Michael Linton's Bayeux Tapestry: 1066 - A Medieval Mosaic and Puzzles
Medieval Mosaic
THE
BATTLE ABBEY ROLL.
WITH SOME
ACCOUNT OF THE NORMAN LINEAGES.
IN THREE VOLUMES.—VOL. I
LONDON:
JOHN MURRAY, ALBEMARLE STREET.
1889.
LONDON:
PRINTED BY WILLIAM CLOWES AND SONS, LIMITED,
STAMFORD STREET AND CHARING CROSS.
This electronic edition
was prepared by
Michael A. Linton, 2007
www.1066.co.nz
"Willelmus Arcarius" held a barony in the hundred of Sunburne, in Hampshire. (Domesday.) This family took its name from the office it held under the Dukes of Normandy before the Conquest. Its derivation is rather uncertain, but a family of L'Archer, still flourishing in Brittany, bears the same three arrows that were borne by the English Archers, differenced in tincture. The latter claim as their ancestor Fulbert l'Archer, the father of Robert, to whom the Conqueror entrusted the charge of his son, afterwards Henry I. But Robert the tutor was the son of William (see Fitz William) and not of Fulbert, who is neither found in Domesday, nor in any list now extant of the Conqueror's companions. According to the habit of those times, Robert only took the name of Archer after his father's death, and was the undoubted progenitor of the Barons Archer.—Recherches sur le Domesday.
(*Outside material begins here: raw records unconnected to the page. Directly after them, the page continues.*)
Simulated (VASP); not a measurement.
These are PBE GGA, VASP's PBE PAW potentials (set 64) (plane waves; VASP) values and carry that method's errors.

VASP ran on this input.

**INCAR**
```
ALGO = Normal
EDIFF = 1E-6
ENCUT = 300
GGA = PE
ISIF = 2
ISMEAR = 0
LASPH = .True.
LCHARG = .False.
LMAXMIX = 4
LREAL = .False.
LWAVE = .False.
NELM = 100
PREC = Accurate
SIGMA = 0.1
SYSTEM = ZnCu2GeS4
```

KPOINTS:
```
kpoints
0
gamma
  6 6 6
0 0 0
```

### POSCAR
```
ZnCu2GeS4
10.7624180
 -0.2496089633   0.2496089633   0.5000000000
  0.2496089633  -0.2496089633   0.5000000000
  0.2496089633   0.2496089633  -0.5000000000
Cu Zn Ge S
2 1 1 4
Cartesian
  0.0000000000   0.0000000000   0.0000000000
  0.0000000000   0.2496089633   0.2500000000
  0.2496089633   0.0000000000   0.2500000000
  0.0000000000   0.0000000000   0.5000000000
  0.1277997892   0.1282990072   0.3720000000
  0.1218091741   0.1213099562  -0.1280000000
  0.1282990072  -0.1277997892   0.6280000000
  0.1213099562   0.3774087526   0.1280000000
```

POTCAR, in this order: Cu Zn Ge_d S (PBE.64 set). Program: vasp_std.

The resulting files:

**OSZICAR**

On his accession to the throne, Henry I. proved his gratitude to his former tutor by considerable grants of land; and Robert l'Archer added to these by marrying an heiress. His wife Sebit, the daughter of Henry de Villiers, sewer of the Earl of Warwick, brought him Umberslade in Warwickshire, which he transmitted to nineteen generations of his descendants in the male line. It was a regular and monotonous succession, unbroken by forfeiture or attainders, and unmarked by any violent transitions of fortune. His grandson was champion to Thomas Earl of Warwick, who by special grant conferred on him and his heirs, liberty to hunt and hawk in his demesne, paying twelve broad arrows and a couple of capons yearly at Whitsuntide as an acknowledgment. Thomas Archer served under John of Gaunt in the French wars; and was taken prisoner in 1373 while on a foraging expedition at Ouchy-le-Chateau near Soissons. His successor, again, was summoned in 1419, "as one that did bear ancient arms from his ancestors," to serve the King in person for the defence of the realm. Sir Simon Archer, sheriff of Warwickshire in 1627, a man of letters well versed in antiquarian lore, aided Sir William Dugdale in compiling his history of the county. Thomas, his son, was a colonel in the service of the parliament, and raised a troop of horse at his own expense; but, on discovering the ulterior designs of his leaders, threw up his commission and left England; remaining abroad till the Restoration. His grandson was created Lord Archer of Umberslade in 1747; but this title expired in 1778 with Andrew, second lord, who left three daughters and coheiresses; 1. Sarah, first Countess of Plymouth and then Countess Amherst; 2. Elizabeth, married to Christopher Musgrave, a cadet of the house of Eden Hall; and 3. Maria, married to Henry Howard of Corby. All, except Maria, left children.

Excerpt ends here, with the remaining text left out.